D. Subbarao winds up five turbulent years as RBI Governor; a period that he admits saw ‘not a single week of respite’. He began his tenure in September 2008 just as the Lehman crisis began unfolding, causing a worldwide seizure of credit markets, followed by a recession. As he demits office, India is grappling with another crisis.
Looking at the state of the currency (new lows) and inflation (rising again), it may be tempting to judge him harshly. Economic growth has slowed down to its lowest level in a couple of years. That’s not a happy denouement to his tenure. Despite his best intentions, the policies he unveiled did not yield the desired results always.
‘Governor is human’
He may have been a bit unlucky here. In his defence, it can certainly be said that he had to make many judgment calls. And as he has acknowledged self-deprecatorily more than once, even the Governor is human and cannot know everything. The contrarian trends among different data points, the quality of the data itself and its frequent revision in succeeding months seldom made these calls easy or the consequences clear.

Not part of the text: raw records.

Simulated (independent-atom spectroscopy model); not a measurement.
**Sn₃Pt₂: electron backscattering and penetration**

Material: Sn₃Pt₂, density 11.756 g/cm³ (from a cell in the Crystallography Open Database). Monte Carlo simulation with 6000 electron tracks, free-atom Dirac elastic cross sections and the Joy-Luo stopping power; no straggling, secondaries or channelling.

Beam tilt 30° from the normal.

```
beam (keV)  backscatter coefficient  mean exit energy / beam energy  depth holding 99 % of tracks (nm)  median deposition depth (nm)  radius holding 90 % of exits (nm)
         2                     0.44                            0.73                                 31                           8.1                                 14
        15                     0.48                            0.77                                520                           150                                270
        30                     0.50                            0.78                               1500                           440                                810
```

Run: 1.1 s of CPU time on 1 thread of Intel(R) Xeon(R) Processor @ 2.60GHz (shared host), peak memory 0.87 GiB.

If the results didn’t materialise in the manner envisaged, it was also because there were other forces at work.
Subbarao was only one of the many dramatis personae in an expanding cast of players and events. Although his role was pivotal, he was not entirely free of constraints, like most economic agents.
To provide a metaphor, imagine the economy as a car being driven with just the brakes in his control while the steering, gears, accelerator, signals and other controls were in different hands – with the accompanying cacophony as every one chipped in with their two bit of advice of how to drive the car.
Subbarao came to the RBI at a particularly difficult time. The fact that he was earlier the Finance Secretary (though a positive) was viewed with suspicion. He was also succeeding Y. V. Reddy, a man whose reputation grew larger than life as an independent central banker who prevented India from falling into the crisis with his pre-emptive steps. These were large boots to fill and Subbarao can be excused for feeling overwhelmed and anxious about not failing.
Fire-fighting mode
With practically no time to settle in, he had to straightaway move into fire-fighting mode, unwinding rapidly some of the steps taken by his predecessor in those extraordinary weeks during the winter of 2008.
Repo rate, the RBI’s key policy rate was cut by a whopping 425 basis points to 4.75 per cent, while cash reserve ratio (the money parked by banks with RBI) was cut by 400 basis points to 3.25 per cent, in just seven months between October 2008 and April 2009.
But the storm clouds had begun gathering once again. The ‘fiscal stimulus’ provided by the Government saw a spending spree that saw government borrowing shoot up three-fold in just one year.
At this point, he sounded his warning notes regularly and began hiking rates when he saw inflation moving up and remaining unyielding. The 13 consecutive hikes in repo rates, in instalments of 25 basis points called ‘baby steps’, (which he acknowledged a shade ruefully would stick to him as a moniker) may now seem, with the benefit of hindsight, a bit too slow.
But as he explained then and later, he did it slowly because he did not want to choke growth. And perhaps what critics also often forget is that the baby steps were happening every 45 days.
Standing his ground
For someone who has been a bureaucrat, his tenure was surprisingly marked by many differences with the Government — with the principal bone of contention being his refusal to cut rates to the extent desired, as long as inflation remained high.
He resisted the entreaties of industry, the Finance Ministry, an assorted range of busybodies in Delhi and, of course, his own technical advisory committee. He did it with grace and patience, explaining his stance repeatedly and without saying anything dishonourable about the government.
Without providing ‘sound bytes’, he still increased the tempo of communication from the central bank and tried to inculcate a culture of transparency. In particular, his attempt to provide ‘forward guidance’ to markets while making it clear that he was retaining his options to act differently, were notable innovations.
While remaining steadfast to the idea of autonomy of the central bank, he was also ready to make the RBI accountable to Parliament and suggested the institution of regular testimonies before parliamentary committees on the lines of that done in the US now.
Chidambaram may have unwittingly paid him and his tribe a tribute a year ago, when he said that ‘The Government may have to walk the path of growth alone.’ Looked at it in isolation, the comment is a bit unfair even to the RBI — since they are not against growth, as Subbarao has clarified many times.
In standing up to the Finance Minister and for his institution (RBI) in his own quiet way, he may have made his most significant contribution to central banking.
He bequeaths a good tradition to his successor. The RBI and the country have been well-served by this scholarly, thoughtful, modest and dignified man. Posterity will be kinder to him.